Development Guide
Once you know your inputs and outputs of your MAS middleware, you’re ready to start developing.
- Development Guide
- Apache Kafka
- Templates
/running
Endpoint- How Many Annotations Can You Return?
- Testing
- Moving Forward - Checklist
Apache Kafka
DiSSCo communicates with MASs through an Apache Kafka messaging queue. Kafka allows events, such as tasks or data updates, to be sent between systems in a highly reliable and scalable way. When a user schedules a MAS via the DiSSCover platform, DiSSCo dispatches a Kafka message to the designated MAS, initiating the annotation process.
Kafka topics are unique names used to organize messages. Kafka producers write data to topics, and consumers read data from topics. You will need to set up a kafka topic provided by the DiSSCo team. Your MAS will send its result as a kafka message of the same topic. It is best to store this topic name in an environment variable.

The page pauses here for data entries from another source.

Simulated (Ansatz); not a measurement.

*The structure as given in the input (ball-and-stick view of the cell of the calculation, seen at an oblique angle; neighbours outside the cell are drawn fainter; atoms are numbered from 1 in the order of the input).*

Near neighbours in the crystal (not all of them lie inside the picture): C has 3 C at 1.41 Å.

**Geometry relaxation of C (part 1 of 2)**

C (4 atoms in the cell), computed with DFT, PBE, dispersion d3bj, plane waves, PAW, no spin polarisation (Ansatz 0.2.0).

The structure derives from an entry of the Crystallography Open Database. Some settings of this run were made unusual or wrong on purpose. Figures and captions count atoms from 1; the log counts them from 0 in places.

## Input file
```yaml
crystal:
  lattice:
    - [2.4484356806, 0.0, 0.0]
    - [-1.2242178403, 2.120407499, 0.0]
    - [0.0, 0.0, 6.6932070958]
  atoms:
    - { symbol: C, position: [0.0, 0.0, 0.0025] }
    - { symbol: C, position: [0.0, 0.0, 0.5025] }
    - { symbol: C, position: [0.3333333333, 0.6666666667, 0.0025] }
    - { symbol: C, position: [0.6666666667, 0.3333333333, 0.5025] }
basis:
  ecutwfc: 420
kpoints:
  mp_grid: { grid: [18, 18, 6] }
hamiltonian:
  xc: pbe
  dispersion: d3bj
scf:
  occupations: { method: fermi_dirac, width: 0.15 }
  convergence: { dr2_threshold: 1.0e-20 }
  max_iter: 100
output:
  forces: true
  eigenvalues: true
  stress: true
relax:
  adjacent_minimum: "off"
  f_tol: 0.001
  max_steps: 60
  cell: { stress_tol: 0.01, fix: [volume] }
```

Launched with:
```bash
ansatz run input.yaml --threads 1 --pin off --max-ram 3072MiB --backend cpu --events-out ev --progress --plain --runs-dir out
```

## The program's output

In python, you can easily set up a producer like so:
import os
import json
from kafka import KafkaConsumer, KafkaProducer
consumer = KafkaConsumer(os.environ.get('KAFKA_CONSUMER_TOPIC'),
group_id=os.environ.get('KAFKA_CONSUMER_GROUP'),
bootstrap_servers=[os.environ.get('KAFKA_CONSUMER_HOST')],
value_deserializer=lambda m: json.loads(m.decode('utf-8')),
enable_auto_commit=True)
producer = KafkaProducer(bootstrap_servers=[os.environ.get('KAFKA_PRODUCER_HOST')],
value_serializer=lambda m: json.dumps(m).encode('utf-8'))
The environmental variables (KAFKA_CONSUMER_TOPIC
, KAFKA_CONSUMER_GROUP
, KAFKA_CONSUMER_HOST
, KAFKA_PRODUCER_HOST
) are injected into the service by DiSSCo when the service is deployed.
You can capture incoming messages using the consumer
. The following code will only run when a message is sent with the topic defined previously.
for msg in consumer:
json_value = msg.value
object_data = json_value['data']
Templates
To get started on development, you can fork the MAS Template on GitHub. The annotation
package contains code that will format a result forom an API to the openDS annotation model. Two templates are provided: a default template and a batch template.
There are also some functional MASs available on GitHub you may use as a reference.
/running
Endpoint
As an added value service to the user, DiSSCo tracks the progress of a job through states:
- SCHEDULED
- RUNNING
- COMPLETED
- FAILED
When a MAS receives a message, it is strongly recommended to call the /running
endpoint. This indicates to DiSSCo the message has been received by the mas and the job is running. DiSSCo can then inform the user of the development.
The endpoint has no body, and is reached at /api/mjr/v1/{JOB-ID}
.
In deployment, DiSSCo automatically populates the RUNNING_ENDPOINT
environmental variable with the correct endpoint, depending on the environment is being run on.
- Test:
https://dev.dissco.tech/api/mjr/v1/{JOB-ID}
- Acceptance:
https://sandbox.dissco.tech/api/mjr/v1/{JOB-ID}
- Production:
https://api.dissco.eu/mjr/v1/{JOB_ID}
How Many Annotations Can You Return?
Your MAS may produce one, multiple, or no annotations on one target. This section explains how to handle multiple or no annotations.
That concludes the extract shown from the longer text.